Editor and Publisher Misses the Point on Hiltzik
Editor and Publisher mentions the Hiltzik suspension in this clueless article. In keeping with Big Media’s consistent misunderstanding of the facts, the Editor and Publisher article completely fails to mention downplays the reason Hiltzik’s use of pseudonyms was so dishonest: because he used them to shill for himself (or, as we bloggers say, he used them as “sock puppets”). From the article:
This brings us to the case of Michael Hiltzik, the L. A. Times columnist who recently lost his “Golden State” blog after it became apparent that he had been posting comments on his own and other blogs under pseudonyms. The paper said in a editors’ note that Hiltzik’s blog had been suspended because he has violated The Times’s ethical guidelines, which “require editors and reporters to identify themselves when dealing with the public.”
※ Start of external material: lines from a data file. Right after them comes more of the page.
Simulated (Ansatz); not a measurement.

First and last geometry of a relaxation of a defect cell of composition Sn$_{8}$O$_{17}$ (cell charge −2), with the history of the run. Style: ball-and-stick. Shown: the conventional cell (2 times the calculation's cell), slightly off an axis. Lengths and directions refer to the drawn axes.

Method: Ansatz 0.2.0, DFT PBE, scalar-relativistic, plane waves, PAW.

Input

In posting to his own blog under a fake name, Hiltzik was clearly abusing the trust the paper had placed in him, and the Times has a right to protect the reputation that its brand depends on. But writing praise about yourself in pseudonym-ed comments is like a sitcom using a laugh-track; pretty lame, but not ultimately harmful. It just implies that Hiltzik isn’t confident enough in his own writing to let it speak for itself (surprising for a Pulitzer-winning journalist).
But even if he himself hadn’t written the fake comments, he could as easily have gotten a friend to write similar comments under a fake name, thus sidestepping the writer-dealing-with-the-public problem. Whose “crime” would it be then?
In posting to the other blogs — outside his L.A. Times home — under false names, Hiltzik’s “crime” is even less damning. Surely Hiltzik wasn’t the only person posting to these blogs under fake names. And in posting these false comments, was Hiltzik acting on behalf of the paper or simply acting as a citizen of the Internet whose right it is to engage in this kind of anonymous discourse?
I doubt that Hiltzik would be bound by the Times’ ethical guidelines for content in an online dating profile. Does his association with the paper automatically disallow him from fully participating in this not-totally-real aspect of the Internet? If so, then he’s likely a poorer blogger for it.
Sheesh. Bloggers do not require sock puppets to make their arguments. The author of this piece is obviously unaware of very flippant about the way Hiltzik used his pseudonyms as cheerleaders for his own arguments, and as attack dogs set upon his Internet enemies. Given his fundamental misunderstanding of Hiltzik’s transgression, I’m guessing that the author read about the controversy in the mainstream media, rather than on my blog (which he fails to link to).
L.A. Times editors must be thrilled at the way this is all being spun.
Isn’t Big Media great? Whenever you really know something about the facts of a particular story, that’s when they seem to screw it up worse than ever. And every person who experiences this thinks to himself: wow, it’s a good thing they don’t screw up other stories the way they screwed up this one.
UPDATE: I have corrected the post in response to a commenter, who notes that the piece actually does mention that Hiltzik “wr[ote] praise about [him]self in pseudonym-ed comments.” I had missed this even after reading the piece twice earlier, albeit rather quickly both times. What I had noticed was that the author seemed to think Hiltzik needed the ability to shill for himself:
Does his association with the paper automatically disallow him from fully participating in this not-totally-real aspect of the Internet? If so, then he’s likely a poorer blogger for it.
What in the world?? Hiltzik is a poorer blogger for the inability to use phony sock puppets as a chorus of cheerleaders and defenders?
This author is a bigger idiot than I’d thought. He knows what Hiltzik did, and still defends it as necessary and a blogger’s prerogative.
No wonder I misunderstood him the first time.